There’s some good news for boomers and Gen Xers who value job freedom: Freelance, contractor, contingent and on-call work arrangements are on the rise in the job market.

Freelance and contract work have always been available as job options, but these positions are becoming more commonplace as employers look to increase flexibility in their staffing. For example, a delivery service might want to hire more freelance drivers to help with a holiday rush or a small business might want a contractor to help with a short-term project such as the redesign of its website.

Experts say freelance work gives older adults the opportunity to try out jobs they may have long dreamed about or to make extra money on the side. They also note that contract work can be a pathway for adults who are re-entering the workforce.

In fact, according to some economic research, almost all of the growth in the labor market stems from the expansion of the temporary workforce. "Much of the jobs growth in the last 10-15 years has occurred in nontraditional, alternative ways of working," says Jonas Prising, chairman and CEO of Manpower Group, which studies the labor market. "What people want is changing. They are working longer, learning more and seeking a better balance between work and home.”

In a survey last year of more than 9,000 workers, Manpower discovered that for workers from 50 to 65, the appeal of freelance jobs lies in finding work that’s meaningful rather than getting paid well. This was the only age group in the survey that valued the type of work over income.

A recent study from Upwork, a website that matches freelancers with jobs, and the Freelancers Union, a nonprofit that advocates on behalf of contract workers, found that people over age 55 made up 28 percent of the contingent workforce last year. Contract-work opportunities can be found in nearly every occupation. The most promising fields include accounting, multimedia artist, delivery truck driving and management consulting, according to research from the job-search website CareerCast.

The Upwork study also revealed a key disadvantage to freelancing: income unpredictability. Contract work can be lucrative. Some 36 percent of the freelancers who responded said they earned more than $75,000 annually. But building and maintaining a client base takes time and doesn’t always guarantee a steady flow of projects. Among full-time freelancers, 63 percent had to take money out of their savings at least once a month, compared with only 20 percent of nonfreelancers.

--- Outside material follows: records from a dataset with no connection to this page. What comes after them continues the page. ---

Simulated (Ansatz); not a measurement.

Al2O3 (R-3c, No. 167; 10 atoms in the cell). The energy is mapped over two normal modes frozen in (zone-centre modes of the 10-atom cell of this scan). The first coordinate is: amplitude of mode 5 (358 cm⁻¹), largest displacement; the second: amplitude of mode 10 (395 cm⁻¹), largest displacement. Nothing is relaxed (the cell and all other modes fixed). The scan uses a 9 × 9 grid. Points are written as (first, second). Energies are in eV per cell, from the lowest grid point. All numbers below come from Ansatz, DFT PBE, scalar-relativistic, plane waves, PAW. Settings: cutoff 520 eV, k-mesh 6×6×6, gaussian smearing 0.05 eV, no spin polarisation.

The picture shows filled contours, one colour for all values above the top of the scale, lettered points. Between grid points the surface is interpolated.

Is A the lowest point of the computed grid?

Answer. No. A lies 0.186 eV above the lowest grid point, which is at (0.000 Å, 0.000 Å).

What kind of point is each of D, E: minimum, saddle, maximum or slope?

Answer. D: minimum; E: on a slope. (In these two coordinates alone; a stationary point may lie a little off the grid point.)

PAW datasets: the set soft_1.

Upwork is one of several websites that specialize in helping freelancers find jobs. In exchange for connecting contract workers with clients, most websites charge fees. Upwork and Guru, for example, deduct a fee based on the value of the contract. Another prominent option, LinkedIn’s ProFinder, charges a membership fee of $59.99 per month. There are many other freelance websites online, so it is important to check their fees before bidding for contracts.

Of course, most older workers have an edge in the freelance search: strong networks of professional contacts. “What we are seeing is that these freelance professionals are breaking away from the corporate world by leveraging their extensive professional networks to launch their solo careers and successfully land business leads,” says Yu Liu, who is lead product manager for ProFinder. Liu also notes that older workers tend to have networks full of people who wield decision-making power within their companies about whether to bring freelancers aboard.